Was that transition between conversations always so quick, or did you need to revise out some mechanical explanation?
Caeli Widger
The 800-word limit is incredibly restricting. No room whatsover for mechanical explanation! This felt totally unnatural to me. I’m longwinded by nature. Novel-writing suits me—no parameters! But I simply had no choice with this essay. The original graph you cite was originally MUCH longer. I had to pare down every single inessential word. The NYT’s incredibly diligent fact-checking system also helped impose limits. I had to supply screen shots of my text conversations with Stacey and use them verbatim in the essay—no paraphrasing allowed!
Michael Noll

In Caeli Widger’s debut novel, Real Happy Family, family drama leads to a public intervention on a TV reality show and in a seedy Reno motel room.

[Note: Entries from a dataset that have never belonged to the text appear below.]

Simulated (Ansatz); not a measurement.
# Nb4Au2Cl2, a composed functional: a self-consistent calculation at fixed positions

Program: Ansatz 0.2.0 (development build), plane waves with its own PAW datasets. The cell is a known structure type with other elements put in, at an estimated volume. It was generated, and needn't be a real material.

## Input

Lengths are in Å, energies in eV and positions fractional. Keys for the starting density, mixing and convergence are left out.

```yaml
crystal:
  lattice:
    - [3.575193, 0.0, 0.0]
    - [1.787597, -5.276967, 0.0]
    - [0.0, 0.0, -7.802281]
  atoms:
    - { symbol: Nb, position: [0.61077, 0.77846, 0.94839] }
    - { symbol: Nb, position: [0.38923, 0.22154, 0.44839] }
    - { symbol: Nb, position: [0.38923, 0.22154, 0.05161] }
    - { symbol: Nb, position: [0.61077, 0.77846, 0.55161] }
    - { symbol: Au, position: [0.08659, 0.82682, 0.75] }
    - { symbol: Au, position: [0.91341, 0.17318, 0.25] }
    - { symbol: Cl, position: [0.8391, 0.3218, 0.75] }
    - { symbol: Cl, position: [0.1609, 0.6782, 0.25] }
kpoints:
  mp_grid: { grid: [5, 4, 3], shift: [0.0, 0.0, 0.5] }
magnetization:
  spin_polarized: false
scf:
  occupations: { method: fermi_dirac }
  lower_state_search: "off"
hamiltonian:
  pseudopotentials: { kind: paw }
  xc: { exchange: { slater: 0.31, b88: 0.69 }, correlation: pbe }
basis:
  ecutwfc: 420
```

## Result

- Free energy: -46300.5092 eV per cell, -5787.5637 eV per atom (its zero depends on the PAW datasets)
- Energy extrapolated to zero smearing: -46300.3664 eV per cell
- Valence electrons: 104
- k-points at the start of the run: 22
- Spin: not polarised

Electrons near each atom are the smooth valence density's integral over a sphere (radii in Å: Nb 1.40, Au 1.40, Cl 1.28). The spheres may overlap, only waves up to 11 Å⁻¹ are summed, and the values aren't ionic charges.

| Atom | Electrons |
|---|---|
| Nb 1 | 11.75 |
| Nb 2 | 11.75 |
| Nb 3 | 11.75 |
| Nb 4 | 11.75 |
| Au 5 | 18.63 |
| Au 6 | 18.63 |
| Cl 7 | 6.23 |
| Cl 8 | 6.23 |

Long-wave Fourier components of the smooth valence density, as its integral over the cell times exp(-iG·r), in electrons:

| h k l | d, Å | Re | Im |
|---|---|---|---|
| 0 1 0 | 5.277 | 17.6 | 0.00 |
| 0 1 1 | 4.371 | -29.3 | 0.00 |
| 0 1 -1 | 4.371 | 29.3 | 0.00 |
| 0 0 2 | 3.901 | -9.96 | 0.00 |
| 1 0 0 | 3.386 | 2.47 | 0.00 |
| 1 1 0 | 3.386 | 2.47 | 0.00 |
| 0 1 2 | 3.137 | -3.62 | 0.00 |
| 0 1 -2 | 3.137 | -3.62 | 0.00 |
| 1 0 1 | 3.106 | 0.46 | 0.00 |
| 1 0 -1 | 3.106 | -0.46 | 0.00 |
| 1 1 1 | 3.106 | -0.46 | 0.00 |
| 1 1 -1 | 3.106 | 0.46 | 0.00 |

Your first novel, Real Happy Family, will be released next month. Outside of poetry or highly academic work, there’s probably not a form that is more different than a novel than a personal essay. One is long, digressive, and invented, and the other is short, narrowly-focused, and true. Was it difficult to move from novel-writing to essay-writing?
Caeli Widger
In ways yes, but in others, writing this essay felt like a reprieve from the open-endedness of my usual genre. I’d never really written a personal essay before, outside of one workshop back in grad school. I’d spent years writing short fiction, and when my stories began to creep beyond 10k words, I decided it was time to take the plunge and commit to a novel. And it was totally liberating. But also overwhelmingly free, if that makes sense. You can go anywhere in a novel: into any character’s head, anywhere in time. You can indulge in descriptive language, you can digress for chapters at a time. Of course, in the end, you must impose control and revise endlessly, but there is a Wild West feeling to the early drafts that was pleasantly minimal in the crafting of my essay. Even in that very first “rant draft,” I was fueled by specific subject matter and knew I couldn’t go on too long. This is not to say that I found the form easier—certainly not! Not only did the prose require strict discipline, but it took a long time to tease what I truly wanted to stay out of the piece while staying within 800 words. The piece must have had 30 different endings. Jillian kept sending it back to me saying, Try again. I kept trying to force a transformation on the end. I was avoiding (subconsciously) being honest and facing the fact that what I learned from the experience is that probably won’t change. And that was an uncomfortable, if painful, realization. In this respect, the two forms (novel and short essay) are similar: both require a great amount of patience and openness on the part of the author in order for the true subject to “reveal” itself.